Lawmakers from both sides reveal in late-night session that Mike Pompeo told them Trump CAN attack Iran –because Congress never withdrew their post-9/11 military go-ahead allowed Bush to bomb Iraq
- A Democrat and a Republican said in the wee hours of Thursday morning that Mike Pompeo told them the White House already has the authority to attack Iran
- Lawmakers are concerned Trump will lean on a 2001 authorization Congress passed after 9/11 so George W. Bush could bomb Iraq
- That authorization was never rescinded
- Trump has shown no public appetite for a war against Iran but the Islamist nation has been attacking oil tankers in the Persian Gulf
Secretary of State Mike Pompeo has told members of Congress that the Trump administration has the legal and constitutional authority to attack Iran if it threatens America’s interests or allies, according to a Democratic lawmaker.
Michigan Rep. Elissa Slotkin, a former acting assistant secretary of defense during the last two years of the Obama administration, made the stunning revelation just before 3 o’clock in the morning as House Armed Services Committee members jousted over a Pentagon funding bill.
Democrats on the committee want to insert a line in the bill that explicitly forbids using the post-9/11 Authorization for the Use of Military Force — which Congress approved so President George W. Bush could attack Iraq — as justification for doing the same thing to Iran.
Slotkin and Florida Republican Rep. Matt Gaetz, a conservative Trump ally, said an administration official told them they could lean on that resolution, which Congress never rescinded, to keep Tehran in line.
Secretary of State Mike Pompeo told Congress President Donald Trump has the authority to attack Iran


Lawmakers are concerned that Trump will use this authority to attack Iran as tensions escalate between Washington and Tehran
‘We were absolutely presented with a full formal presentation on how the 2001 AUMF might authorize war on Iran,’ Slotkin declared.
‘Secretary Pompeo said it with his own words,’ she insisted as senior Republicans objected.
‘He did not say “I want to go to Iran and I’m going to use 2001”,’ she cautioned. ‘He referenced – I don’t want to go into the details – he referenced a relationship between Iran and al-Qaeda.’
Slotkin later characterized Pompeo’s presentation as an effort to get congressional buy-in for what the State Department already believes is the case.
‘Once he opened that door he asked for an answer,’ she said.
Still, members from both parties dithered on whether to insert the language forbidding an attack on Iran based on a 28-year-old green light targeting a different country.
‘If it’s a messaging thing that people are concerned about,’ Slotkin said, ‘maybe they can vote for nothing.’

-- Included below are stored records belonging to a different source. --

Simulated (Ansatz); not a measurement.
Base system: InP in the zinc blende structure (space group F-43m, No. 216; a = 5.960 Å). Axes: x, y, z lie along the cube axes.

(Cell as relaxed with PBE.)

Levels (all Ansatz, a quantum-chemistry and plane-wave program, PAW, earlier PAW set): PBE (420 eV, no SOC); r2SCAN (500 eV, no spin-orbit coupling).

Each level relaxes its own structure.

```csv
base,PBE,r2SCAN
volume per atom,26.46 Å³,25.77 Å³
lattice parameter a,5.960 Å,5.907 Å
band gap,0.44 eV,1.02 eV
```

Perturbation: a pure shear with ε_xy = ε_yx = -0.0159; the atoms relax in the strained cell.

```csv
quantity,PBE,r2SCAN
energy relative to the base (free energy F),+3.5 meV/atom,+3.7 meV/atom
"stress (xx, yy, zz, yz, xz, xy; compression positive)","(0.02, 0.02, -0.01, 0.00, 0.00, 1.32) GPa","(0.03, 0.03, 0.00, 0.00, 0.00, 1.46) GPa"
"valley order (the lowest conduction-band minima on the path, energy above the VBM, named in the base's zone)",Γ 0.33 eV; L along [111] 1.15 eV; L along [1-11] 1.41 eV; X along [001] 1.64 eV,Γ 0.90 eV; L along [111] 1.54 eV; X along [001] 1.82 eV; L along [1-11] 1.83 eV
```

But she argued that a one-sentence brush-back pitch to the White House ‘seems the minimalist way that we can still preserve the constitutional rights of this body to authorize military force.’
House Speaker Nancy Pelosi told reporters on May 16 that she didn’t believe President Trump had his eye on attacking Iran by leaning on the old AUMF, even as Iran grew more belligerent and started attacking oil tankers in the Persian Gulf.
‘I like what I hear from the president, that he has no appetite on this,’ she said then.
‘I hope the president’s advisers recognize that they have no authorization to go forward in any way,’ Pelosi added, warning that Congress might act to counter the White House.
Gaetz backed up Slotkin but didn’t say when the Pompeo briefing occurred.
‘I recall a briefing in the CVC [Capitol Visitors Center] where information was shared that is not consistent with what you’re saying to us regarding the connections between the 2001 and Iran,’ he told Democrats.
‘I know we can’t get too precisely into that and who said it. But the notion that the administration has never maintained that there are elements of the 2001 AUMF that would authorize their hostilities toward Iran is not consistent with my understanding of what they said to us.’



Democrats want to insert a line in the bill that forbids using the post-9/11 Authorization for the Use of Military Force
Ohio Republican Rep. Mike Turner, an Armed Services Committee veteran and eight-term lawmaker, cautioned Gaetz that he hear the same briefing and interpreted it differently.
‘I can assure you that no one stood in front of you and said that the 2001 AUMF, on behalf of this administration, provided them sufficient authority to go into Iran,’ he said.
A State Department spokesperson did not immediately respond to a request for comment.
The U.S. is pursuing what it calls a ‘maximum pressure campaign’ of sanctions against Iran to reduce its revenue streams from oil and other economic activities, in an attempt to curb what it sees as Tehran’s disruptive policies in the region.